As an early example of people engaging with each other online, alt.tv.twin-peaks helped establish behaviors and patterns that eventually evolved into today's social media-obsessed culture. It also meant that Jenkins had a head start on understanding the internet and how it would eventually change our world, which he's chronicled ever since in his work, including the fascinating text ”Convergence Culture."
”It meant that I was ahead of the curve in watching that development of online fandom leading up to that moment of ‘Lost,' where I think the news world and everyone else discovered just how intense the online engagement with television was. ‘Twin Peaks' is, in so many ways, a trend setting show," Jenkins said.
”Lost," of course, was a game-changer in terms of the relationship between television, the fans who watched it, and the digital means that they used to talk about it. As Jenkins explained, ”The idea of creating reference sites online to pull together all the information, people passing back and forth alternative conspiracy theories about what would happen, the show intentionally embedding little secrets and mysteries, Easter eggs which are there for the fans to pick up on and discuss, the perception that maybe the producers were following the fan discussions and altering the story to reflect it — all of the things that people wrote about ‘Lost' were already there with ‘Twin Peaks.'"
Thanks to Twitter now, we know that many showrunners follow the conversation online — but during the original ”Twin Peaks" run, many on Usenet were uncertain if the show's creators were aware of their existence.
”There were rumors that Mark Frost read the discussions," Jenkins said. ”There was some sock puppet who pretended to be David Lynch at one point and was easily disproven not to be, but the widespread understanding was that Mark Frost was reading the discussions."
IndieWire asked if Frost would respond — and it turns out the answer isn't cut-and-dried (all too appropriate, given the nature of the show).
”Halfway through production," Frost wrote via email, ”I received a stack of printouts on my desk as thick as an LA phone book. Chat room dialogues from some online forums that had sprung up. Needless to say, astonishing. I was an early adapter, but still here was concrete evidence a new world was forming right under our feet.
”I read about nine pages and realized ‘this way lies madness, it's way too much to think about.' I set them aside and went back to making the show," he added.

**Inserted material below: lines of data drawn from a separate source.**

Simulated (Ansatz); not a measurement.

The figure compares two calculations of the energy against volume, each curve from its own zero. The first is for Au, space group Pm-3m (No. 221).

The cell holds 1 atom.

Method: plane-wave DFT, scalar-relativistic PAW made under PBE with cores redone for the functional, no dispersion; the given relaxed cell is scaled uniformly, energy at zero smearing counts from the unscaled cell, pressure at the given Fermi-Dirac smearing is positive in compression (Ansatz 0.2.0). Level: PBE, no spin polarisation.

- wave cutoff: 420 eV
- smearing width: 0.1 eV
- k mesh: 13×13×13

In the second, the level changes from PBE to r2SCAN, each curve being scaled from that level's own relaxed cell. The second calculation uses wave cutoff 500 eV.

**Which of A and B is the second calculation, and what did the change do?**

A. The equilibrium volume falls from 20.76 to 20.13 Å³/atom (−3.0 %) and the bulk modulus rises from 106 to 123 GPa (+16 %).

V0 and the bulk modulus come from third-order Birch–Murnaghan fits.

Jenkins' response to that? ”Interesting. Fans imagined Frost reading the posts daily. Today, many productions assign interns to do just this, to identify the audience's preferences and dislikes, to map their response to creative decisions, and create a greater responsiveness," he said. ”No one [at the time] expected ‘Twin Peaks' to do this. If anything, they hoped Lynch and Frost were doing the exact opposite — figure out where the crowd was heading and then throw them a curve ball. The authors were seen as tricksters who wanted to constantly defy expectations, and masterminds who had thought everything out to the Nth degree."